The corridors will be created by connecting the city’s parks, rivers and lakes, highways with green belts and low building blocks in order to promote air flow.
The five primary ventilation corridors are designed to be more than 500 metres wide.
Some secondary corridors will be over 80 metres wide, official news agency Xinhua said in a report.
“In addition to the planned primary and secondary ventilation corridors, other smaller corridors will also be added to the system. Construction in these zones will be strictly controlled, and obstacles along the way will be gradually removed,” the report said.
Cities such as Shanghai and Fuzhou are also building these wide passageways.
Frequent smog has made the Chinese increasingly sensitive to the health hazard. To address public concerns, the government plans to cut the density of inhalable particulate matter by at least 10% in major cities by 2017.
In the coming weeks as severe winter sets in, northern China will switch on coal-fuelled central heating, releasing more pollutants in the air.
Almost “…630,000 square kilometres of land in northeastern China and 380,000 square kilometres of land in northern China have been under the influence of the latest smog spell”, state media quoted the ministry of environmental protection (MEP) as saying yesterday.
Air quality in Beijing, where orange alert was sounded on Friday, deteriorated to dangerous levels and visibility reduced substantially, causing widespread flight delays and cancellations at the Beijing Capital International Airport.
“Seven provinces and municipalities, including Beijing and Tianjin, saw their air pollution index hike, with air quality index (AQI) readings hitting 500 in 11 cities in northeastern China over the November 3-5 period,” Xinhua said in a report.
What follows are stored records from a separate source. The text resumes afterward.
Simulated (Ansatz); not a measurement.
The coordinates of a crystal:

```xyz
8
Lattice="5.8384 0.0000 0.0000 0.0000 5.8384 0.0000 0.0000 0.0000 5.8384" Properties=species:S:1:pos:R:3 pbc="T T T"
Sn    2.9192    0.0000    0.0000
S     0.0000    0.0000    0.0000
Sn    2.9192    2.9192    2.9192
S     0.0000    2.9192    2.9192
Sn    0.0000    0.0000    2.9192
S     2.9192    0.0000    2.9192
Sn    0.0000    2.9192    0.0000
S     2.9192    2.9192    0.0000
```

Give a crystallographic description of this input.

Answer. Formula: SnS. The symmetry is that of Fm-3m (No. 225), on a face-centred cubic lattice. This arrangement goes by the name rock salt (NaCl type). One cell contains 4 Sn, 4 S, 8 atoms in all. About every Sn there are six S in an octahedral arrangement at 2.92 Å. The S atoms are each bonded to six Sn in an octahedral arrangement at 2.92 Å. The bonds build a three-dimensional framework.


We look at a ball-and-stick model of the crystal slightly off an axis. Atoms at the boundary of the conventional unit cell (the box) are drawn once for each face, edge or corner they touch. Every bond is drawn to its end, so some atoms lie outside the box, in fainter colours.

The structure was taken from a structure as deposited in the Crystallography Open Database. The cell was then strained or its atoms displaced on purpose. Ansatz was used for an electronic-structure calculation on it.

In a report released in September, the WHO said China, India and Russia were the three worst countries for pollution. More than one million people died from pollution in China in 2012, at least 600,000 in India and more than 140,000 in Russia, said WHO that has declared polluted air a carcinogen.
The national meteorological centre issued an “orange” smog alert on Friday morning, warning that pollution levels in Beijing, Tianjin and northern Hebei province would remain dangerously high till early weekend.
China has a four-tier color-coded system for pollution, with red being the highest, followed by orange, yellow and blue. The meteorological authorities issue alerts when the AQI touches 200. A higher AQI denotes greater pollution levels.
Authorities in Beijing have also launched a crackdown on heavy vehicles passing through the city’s outer districts, including Daxing and Anqing that failed to meet emission standards. Some truck drivers have been fined up to 1,000 yuan ($148) for violations, a newspaper reported.
PM 2.5 are tiny dust particles that are result of combustion from vehicles, power plants and other industrial activities. These can lodge deep in lungs and blood tissues, triggering respiratory and cardiac problems.